C, and the Power of Threads

Published 11/02/2021

My past two blog posts involve me describing the development of my latest project and first venture in C, an interval timer. I created an implementation using one large for loop, with a sub loop and then all the timing, sound, output inside that loop. This then led to a friend of mine writing a far better implementation in Rust using threads. My original project had a time drift of around 15 seconds over 30 minutes, whereas this new Rust one had a time drift of 0.23 seconds over 30 minutes. You can read more about the details of this in my previous blog post.

Therefore, I set about optimising and improving my version. The first optimisation were minor things - specifying unsigned int, using register for my for loop variables, etc. This shaved off a few milliseconds, but nowhere near enough. The next stage was therefore multi-threading the program, which I decided to use pthreads to do. pthreads standing for POSIX threads of course, since all the cool kids write POSIX-compliant code.

It took some experimentation but eventually I setup 3 threads: Timekeeper, Announcer, and Megaphone, for time, output, and dings respectively. The timekeeper script simply ran through a for loop of intervals and time, as it had in the original version, whereas the announcer processed the time to ouput using a for(;;) to constantly check for a change in the seconds remaining. If a change had occured, it parsed a figlet command and outputted it. The megaphone thread worked similarly, tracking the interval count and playing a ding whenever it changed. I had some initial problems with the announcer thread where it wouldn't output each change only some, which led me to leave the project alone for a day or so in frustration. The next day, I changed a few things which shouldn't have impacted it and it suddenly started working properly. I'm not sure why or how, but I'm not complaining.

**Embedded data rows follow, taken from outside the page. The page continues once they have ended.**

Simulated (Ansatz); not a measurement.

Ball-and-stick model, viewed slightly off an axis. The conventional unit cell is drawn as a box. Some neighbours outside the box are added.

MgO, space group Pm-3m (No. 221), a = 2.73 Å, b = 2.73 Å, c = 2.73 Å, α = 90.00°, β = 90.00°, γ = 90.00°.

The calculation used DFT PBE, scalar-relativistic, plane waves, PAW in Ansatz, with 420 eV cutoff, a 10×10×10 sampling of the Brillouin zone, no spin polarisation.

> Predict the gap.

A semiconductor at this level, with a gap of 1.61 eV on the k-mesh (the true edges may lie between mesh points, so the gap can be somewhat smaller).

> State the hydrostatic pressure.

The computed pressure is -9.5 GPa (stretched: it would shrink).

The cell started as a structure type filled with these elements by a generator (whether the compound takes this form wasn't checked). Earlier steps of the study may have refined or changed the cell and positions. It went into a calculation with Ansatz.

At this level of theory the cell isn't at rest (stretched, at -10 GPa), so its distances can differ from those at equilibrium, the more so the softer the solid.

This concluded with a time drift over 30 minutes of 0.21 - beating my friend's version by 0.02 seconds. Over ten seconds, the drift was 0.003s. By the time I pushed these changes, my friend had posted a new version using some Rust crate to reduce it to microseconds of drift. I was happy enough with my new version - it was a 98.6% time drift decrease from the non-threaded version. And anyways, the average human reaction time is 0.19, so you would barely even have time to theoretically react to the result. Basically, the time drift was down to, for most intents and purposes, a negligible amount.

Either way, the healthy bit of competition was a great motivator for me to learn about multi-threading and how to optimise C code, so despite the fact I concede defeat to the other project, I think we both enjoyed the opportunity to learn some new programming techniques.